Darrow and Altgeld became friends and colleagues in social protest and dissent.
He became active in the Cook County Democratic Party, and joined DeWitt C.
Krieger's campaign for mayor of the city of Chicago on the Democratic ticket. The day after
Krieger's election, Darrow was invited to become special assessment attorney for the
city.
German born John Peter Altgeld had come to the United States with his parents at the
age of three months. Like Darrow, Altgeld grew up on a farm in Ohio. John Peter left home
at an early age to work as a laborer and field hand. The self-educated young man taught
school, then read law and began his practice in Missouri. He then came to Chicago and
prospered both in his law practice and in real estate investments. In 1886 Altgeld was elected
a judge in Chicago. By 1892, he obtained the Democratic nomination for governor of
Illinois. The Democratic Party needed the German vote, and he was of German extraction.
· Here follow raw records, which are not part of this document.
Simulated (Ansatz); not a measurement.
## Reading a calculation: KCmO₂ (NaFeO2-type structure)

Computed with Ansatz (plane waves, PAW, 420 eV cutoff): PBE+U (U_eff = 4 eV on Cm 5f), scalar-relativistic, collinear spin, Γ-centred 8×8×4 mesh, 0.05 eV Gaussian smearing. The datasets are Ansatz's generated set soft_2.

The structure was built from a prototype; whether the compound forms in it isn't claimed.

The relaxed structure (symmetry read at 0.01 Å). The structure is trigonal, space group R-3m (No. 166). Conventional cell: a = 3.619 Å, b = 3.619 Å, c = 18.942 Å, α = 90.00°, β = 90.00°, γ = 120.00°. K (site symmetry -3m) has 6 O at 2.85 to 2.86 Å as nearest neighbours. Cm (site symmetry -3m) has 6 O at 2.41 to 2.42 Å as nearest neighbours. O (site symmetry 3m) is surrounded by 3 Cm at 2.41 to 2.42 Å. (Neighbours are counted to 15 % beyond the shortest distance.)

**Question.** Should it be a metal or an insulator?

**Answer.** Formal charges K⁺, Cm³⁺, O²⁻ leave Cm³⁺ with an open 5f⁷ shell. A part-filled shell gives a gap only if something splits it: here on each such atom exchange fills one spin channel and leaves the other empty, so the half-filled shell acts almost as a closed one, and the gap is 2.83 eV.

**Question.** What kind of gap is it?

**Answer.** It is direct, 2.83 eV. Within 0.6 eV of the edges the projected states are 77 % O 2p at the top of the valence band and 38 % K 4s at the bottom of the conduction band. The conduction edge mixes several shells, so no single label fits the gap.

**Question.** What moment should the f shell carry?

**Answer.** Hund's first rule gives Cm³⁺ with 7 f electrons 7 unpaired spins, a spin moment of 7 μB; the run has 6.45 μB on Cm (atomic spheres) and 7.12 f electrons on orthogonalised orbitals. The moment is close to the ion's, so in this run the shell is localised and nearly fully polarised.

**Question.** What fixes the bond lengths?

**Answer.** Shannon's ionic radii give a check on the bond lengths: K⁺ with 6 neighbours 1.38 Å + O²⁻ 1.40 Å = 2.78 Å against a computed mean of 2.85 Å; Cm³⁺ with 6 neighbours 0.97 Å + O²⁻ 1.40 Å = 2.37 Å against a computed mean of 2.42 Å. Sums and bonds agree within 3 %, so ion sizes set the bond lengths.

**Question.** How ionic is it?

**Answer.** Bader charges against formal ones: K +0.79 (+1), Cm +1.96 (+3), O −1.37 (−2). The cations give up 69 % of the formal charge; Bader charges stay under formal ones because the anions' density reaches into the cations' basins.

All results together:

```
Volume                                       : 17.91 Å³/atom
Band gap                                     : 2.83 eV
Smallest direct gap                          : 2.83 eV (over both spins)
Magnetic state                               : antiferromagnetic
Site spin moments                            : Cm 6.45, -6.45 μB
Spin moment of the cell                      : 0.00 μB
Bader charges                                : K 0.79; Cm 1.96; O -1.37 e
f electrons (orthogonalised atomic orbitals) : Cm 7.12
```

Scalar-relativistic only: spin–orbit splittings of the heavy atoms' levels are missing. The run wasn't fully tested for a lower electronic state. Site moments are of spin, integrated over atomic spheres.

The party wanted a candidate who was a friend of labor, and he had long and strong
sympathy for labor. Moreover, Altgeld was wealthy and could make a substantial
contribution to his own campaign fund. He easily won the nomination and the election,
Darrow serving as a sort of campaign manager. With the help of Altgeld, Darrow soon
became Corporation Counsel for the City of Chicago.
After several years, the Chicago and Northwestern Railway Company offered him the
job of corporation counsel at a much higher salary. He took the job, and to his surprise, he
discovered that he enjoyed corporate law. His employer recognized his anti -- railroad and
pro -- labor bias, but the Company trusted his legal abilities. During those days in Chicago,
railroad trains injured over 400 people per year, and with the aid of the Company's general
claims agent, Ralph C. Richards, he helped many of these injured people without hurting the
Company financially.
But Darrow had not worked for the railroad for very long before the great
Pullman strike occurred. Even though these events occurred in 1894, the facts are still
debatable. Descendants of the central figures in this conflict belonged, and belong, to our
club, and may be present here tonight. Simply put, George Mortimer Pullman invented the
Pullman Car, and developed a large manufacturing enterprise to make these extraordinary
vehicles. He was a great believer in a proper and undistracted lifestyle for his many workers,
and so he built not only the great Pullman Works, but also the Town of Pullman on the far
southeast side. He and his companies owned not only the factory, but the town and all the
buildings in it By some calculations, the wages he paid pretty nearly equaled the cost of a
meager living, and he deducted the rent for the living quarters in Pullman from his workers'
wages. When a recession occurred, he laid off some and reduced the wages of other workers
but did not reduce the rents for his worker's homes. The workers formed a bargaining
committee.
Unions had begun to form in America, and an important young leader of the union movement
was Eugene V. Debs. Young Debs grew up in Terre Haute Indiana, and soon went to work
for the railroads. He extensively educated himself by reading, and he became active in the
community. In fact, he became president of the Terre Haute Literary Club. (That club
operated somewhat differently from ours; Debs brought James Whitcomb Riley, the poet;
Wendell Phillips, the reformer; Robert Ingersoll, the agnostic; and Susan B. Anthony, the
firebrand suffragette, to read papers to his club.) When a locomotive fireman turned up drunk
one night, the locomotive engineer asked Debs to act as fireman, and soon Debs was a
regular part of train crews. Soon he was speaking and organizing railroad men all over the
United States.
The American Railway Union had helped organize the Pullman shops. When the
Pullman workers found it impossible to live on the wages being paid, the union urged
arbitration. Pullman refused. Against the advice of the union, the Pullman workers struck.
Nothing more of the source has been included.